IES Ramon y Cajal

flag_of_spain_-_circle-512Our institution is a state run general secondary school with 1400 students and 110 teachers. We have two lines of Secondary Education, one of them within a Bilingual Programme in English, in which we have to implement CLIL methodology.

In the first year we have started implementing a methodology of Project Based Learning to improve our results and also behaviour. We would like to know more about the methodologies that other European schools use and sharing experiences. We have been a preferential school for gifted students since 2010, having given Emotional Intelligence a major role in the activities not only with these students, but also with whole groups in order to be inclusive.

Thus, EMBRACE will give us the opportunity to share good practise with other European schools with this kind of students to learn from their experience. In general, we think that taking part in this project will allow us to learn more about the use of ICT tools in the classroom. We also have Non-compulsory Secondary Education, and vocational training courses at initial, intermediate and high level.

Within our previous Erasmus+ project, we implemented two charitable activities consisting of a Christmas market with recycled objects and donations one year, and food collecting at Christmas the following year. The results that we got were not as good as we had expected which, instead of discouraging us, made us eager to learn from other schools that traditionally have been celebrating this kind of philanthropic activity with higher success. We need to make our students and staff more aware of the needs other people and also to be more generous and sympathetic in order to become better citizens. We should start by improving interventions in our community first in order to be able to help others beyond it.

Our school is located in a disadvantaged area of Murcia. A motorway, a shopping centre, office blocks and the Justice city; but no housing surround us. Most of our students come from a nearby village or take the bus to come to school from further small villages. Most families have a low socio-economic level and so do not travel abroad. We have students with special needs, and students with hearing problems who need sign language interpreters.
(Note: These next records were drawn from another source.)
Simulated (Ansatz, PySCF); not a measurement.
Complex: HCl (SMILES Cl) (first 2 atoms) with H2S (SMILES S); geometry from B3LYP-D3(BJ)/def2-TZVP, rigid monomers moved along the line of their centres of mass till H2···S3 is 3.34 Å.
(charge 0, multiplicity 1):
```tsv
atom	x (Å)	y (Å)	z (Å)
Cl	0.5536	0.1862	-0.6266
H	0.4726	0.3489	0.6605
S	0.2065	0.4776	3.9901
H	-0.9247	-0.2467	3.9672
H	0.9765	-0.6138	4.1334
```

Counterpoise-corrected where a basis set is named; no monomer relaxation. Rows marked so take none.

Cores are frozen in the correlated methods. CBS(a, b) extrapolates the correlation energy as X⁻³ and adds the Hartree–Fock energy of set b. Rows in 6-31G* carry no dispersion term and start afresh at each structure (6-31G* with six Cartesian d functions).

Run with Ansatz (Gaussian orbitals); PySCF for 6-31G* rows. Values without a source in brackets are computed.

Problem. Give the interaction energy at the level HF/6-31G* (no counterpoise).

There are some students from ethnic minorities that come from a nearby neighbourhood and who do not have a wider cultural understanding since their focus is on their own culture. 13% of our students come from a number of countries, but predominantly from Morocco, Ecuador, Colombia and Bolivia.
For all of our students, the opportunity to get closer to Europe can be a good source of motivation to widen their European dimension, open their minds, to discourage early leaving and to encourage them to do further education. All this will help us reach the objectives of Europe 2020 Strategy, and to go in depth into the European citizenship awareness.

Regarding staff, the head teacher and all his staff believe participation in Erasmus+ projects has a really positive impact on the whole community: families, students and teachers, and that is why there should be more teachers involved.